Debt funds are types of mutual fund schemes in India that invest predominantly in fixed-income securities such as bonds, debentures, treasury bills, commercial papers, etc. They aim to provide regular income and capital preservation over the short to medium term. Debt funds are suitable for investors who have a low to moderate risk appetite and a short to medium-term investment horizon. Debt funds can be further classified into sub-types based on the maturity, credit quality, or type of fixed-income securities they invest in. 

Some examples of debt fund sub-types of mutual fund schemes in India are:

  • Liquid Funds: These funds invest in very short-term debt securities that have a maturity of up to 91 days. They aim to provide high liquidity and low risk by investing in high-quality and low-duration instruments. 
  • Ultra Short Duration Funds: These funds invest in short-term debt securities that have a maturity of 3 to 6 months. They aim to provide higher returns than liquid funds by investing in slightly longer-duration and lower-quality instruments. 
  • Low Duration Funds: These funds invest in short-term debt securities that have a maturity of 6 to 12 months. 
  • Money Market Funds: These funds invest in money market instruments such as treasury bills, commercial papers, certificates of deposit, etc. that have a maturity of up to 1 year. 
  • Short Duration Funds: These funds invest in debt securities that have a maturity of 1 to 3 years. 
  • Medium Duration Funds: These funds invest in debt securities that have a maturity of 3 to 4 years. 
  • Medium to Long Duration Funds: These funds invest in debt securities that have a maturity of 4 to 7 years. 
  • Long Duration Funds: These funds invest in debt securities that have a maturity of more than 7 years. 
  • Dynamic Bond Funds: These funds invest in debt securities of various maturities and credit qualities. 
  • Corporate Bond Funds: These funds invest in debt securities issued by corporations or private sector entities. 
  • Banking and PSU Funds: These funds invest in debt securities issued by banks and public sector undertakings. 

Based on Structure

The classification types of mutual fund schemes in India based on structure are as follows:

  • Open-Ended Funds: These funds allow investors to buy or sell units at any point in time. They do not have a fixed maturity date or a fixed number of units. They are suitable for investors who want to invest and withdraw their money flexibly and at net asset value (NAV) related prices.
  • Close-ended Funds: These funds have a fixed maturity period and a fixed number of units. The key feature is lock-in. They are suitable for investors who want to invest for a fixed term and can tolerate market price fluctuations.
  • Interval Funds: These funds operate as a combination of open and close-ended funds. They allow investors to trade units at predefined intervals. They may be traded on the stock exchange or they may be open for sale or redemption during pre-determined intervals at NAV-related prices. 

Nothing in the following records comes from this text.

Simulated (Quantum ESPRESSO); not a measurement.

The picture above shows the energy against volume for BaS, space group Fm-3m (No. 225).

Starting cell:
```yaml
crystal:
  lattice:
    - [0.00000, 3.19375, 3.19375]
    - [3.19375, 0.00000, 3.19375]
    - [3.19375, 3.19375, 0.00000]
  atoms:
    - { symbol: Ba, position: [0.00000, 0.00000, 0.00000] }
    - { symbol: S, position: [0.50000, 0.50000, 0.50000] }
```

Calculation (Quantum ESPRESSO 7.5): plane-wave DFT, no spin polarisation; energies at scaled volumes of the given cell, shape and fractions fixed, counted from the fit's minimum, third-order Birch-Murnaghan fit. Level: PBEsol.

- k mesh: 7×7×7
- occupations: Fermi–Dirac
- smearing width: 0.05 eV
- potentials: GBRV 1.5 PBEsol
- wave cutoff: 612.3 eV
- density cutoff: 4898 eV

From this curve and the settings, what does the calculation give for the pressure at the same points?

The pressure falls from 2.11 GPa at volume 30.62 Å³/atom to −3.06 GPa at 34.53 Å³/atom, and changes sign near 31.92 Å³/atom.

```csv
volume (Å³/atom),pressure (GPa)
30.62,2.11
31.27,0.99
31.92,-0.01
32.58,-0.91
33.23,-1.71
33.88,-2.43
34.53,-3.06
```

Benefits of Investing in Different Types of Mutual Fund Schemes in India

Investing in different types of mutual fund schemes can offer various benefits to investors, such as:

  • Diversification: Investing in different types of mutual fund schemes can help investors diversify their portfolios across various asset classes, sectors, themes, geographies, etc. This can reduce the overall risk and enhance the overall return of the portfolio.
  • Professional Management: It can help investors benefit from the expertise and experience of the fund managers who manage the funds. The fund managers conduct research and analysis, select the best securities, monitor the performance, and make timely changes in the portfolio to achieve the fund’s objective.
  • Liquidity: It can help investors enjoy liquidity, as they can buy or sell their units at any time (except for close-ended and interval funds). They can also redeem their units at the prevailing NAV, subject to exit load, if any.
  • Flexibility: It can help investors enjoy flexibility, as they can choose from a wide range of schemes that suit their needs, goals, risk appetite, and time horizon.
  • Affordability: It can help investors enjoy affordability, as they can start investing with a small amount of money. They can also invest through systematic investment plans (SIPs).
  • Tax Efficiency: Investing in different types of mutual fund schemes can help investors enjoy tax efficiency, as they can avail of various tax benefits depending on the type of scheme.

How to Choose the Best Type of Mutual Fund Scheme for You?

Choosing the best types of mutual fund scheme in India depends on several factors, such as:

  • Your Investment Objective: You should choose a mutual fund scheme that matches your investment objective, whether it is capital appreciation, income generation, tax saving, or retirement planning.
  • Your Risk Appetite: Choose a mutual fund scheme that suits your risk appetite, whether it is low, moderate, or high. 
  • Your Investment Knowledge: You can choose a mutual fund that matches your investment knowledge, whether it is basic, intermediate, or advanced.
  • Your Investment Cost: You should choose a mutual fund scheme that minimizes your investment cost, whether it is expense ratio, exit load, or tax implications.

By considering these factors, you can choose the best type of mutual fund scheme for you that meets your needs, goals, and preferences. You can also use online tools such as mutual fund calculators or mutual fund comparisons to compare and analyze different mutual fund schemes and select the best one for you. You can also consult a financial advisor or planner who can guide you in choosing among the different types of mutual fund schemes based on your profile and requirements.